Sex Love and You (chapter one Response)
By: regina • Essay • 702 Words • December 8, 2009 • 1,019 Views
Essay title: Sex Love and You (chapter one Response)
After reading Part 1 of Sex, Love, and You by Tom and Judy Lickona, I was pleasantly surprised. Most literature given to teenagers and young adults on the subject of abstinence is rather dry, outdated, and often reads more like a lecturing parent than a helpful guide to making good sexual decisions. How helpful can any book be if it's not read? Sex, Love, and You gives real world reasons why sex isn't a good choice before marriage.

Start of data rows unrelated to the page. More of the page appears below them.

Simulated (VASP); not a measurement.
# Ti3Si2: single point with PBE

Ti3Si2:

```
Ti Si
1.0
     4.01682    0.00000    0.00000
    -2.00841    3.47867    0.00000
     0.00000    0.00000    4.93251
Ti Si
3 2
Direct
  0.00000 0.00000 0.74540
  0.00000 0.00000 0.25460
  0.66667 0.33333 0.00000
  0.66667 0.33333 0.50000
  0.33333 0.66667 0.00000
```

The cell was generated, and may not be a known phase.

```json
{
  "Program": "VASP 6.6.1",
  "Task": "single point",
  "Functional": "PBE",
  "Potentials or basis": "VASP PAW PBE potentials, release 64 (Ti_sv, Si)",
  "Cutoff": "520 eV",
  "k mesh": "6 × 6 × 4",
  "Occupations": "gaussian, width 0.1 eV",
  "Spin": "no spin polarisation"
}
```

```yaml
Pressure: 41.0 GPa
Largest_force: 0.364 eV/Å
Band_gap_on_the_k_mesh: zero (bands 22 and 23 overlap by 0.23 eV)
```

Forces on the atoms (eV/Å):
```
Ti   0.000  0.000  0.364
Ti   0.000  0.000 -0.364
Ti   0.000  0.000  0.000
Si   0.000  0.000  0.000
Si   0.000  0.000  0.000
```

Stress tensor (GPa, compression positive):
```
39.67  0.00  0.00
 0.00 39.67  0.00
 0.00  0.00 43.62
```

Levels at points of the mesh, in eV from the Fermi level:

Overall, I agree with the message given in the first installment of this book. The second chapter was the most informative. It listed thirteen reasons why people my age (junior high kids to college age young adults) are choosing to be "sexually intimate". These reasons are: sexual attraction, societal and media pressure, peer pressure, pressure from a partner, the desire to be "normal", parental example and permissiveness, the wrong kind of sex education, mistaken beliefs, boredom, drinking and drugs, low self esteem, lonliness. and no good reason to say no. I feel the most realistic reasons were societal and media pressure, pressure from a partner, mistaken beliefs, and low self esteem.
Societal and media pressure are all around us. There are people paid hundreds of thousands of dollars every year to "sell" sex to young adults. By sell sex, I mean, to market movies, products, and things to people using sexual innuendo, sexy men and women, and erotic ideas. The most vivid sexually charged commercials we see lately are the AXE personal hygiene products. The slogan is "How dirty boys get clean". The reason these ideas are marketed to teens instead of adults is because teens tend to have disposable incomes. They rarely have bills or any sort of financial responsibility. Any money they make, have, are give, etc can go movies, food, and material things--making them a prime target for advertising agencies and marketing companies. The sentence at the top of page 21 best describes the effect of this: "Eventually, the constant bombardment of sexual messages and sexual stimuli can weaken our defenses and make us more susceptible to sexual temptations". Showing people having a very good time in sexual situations is going to make young adults want to try sex, not the product people are promoting.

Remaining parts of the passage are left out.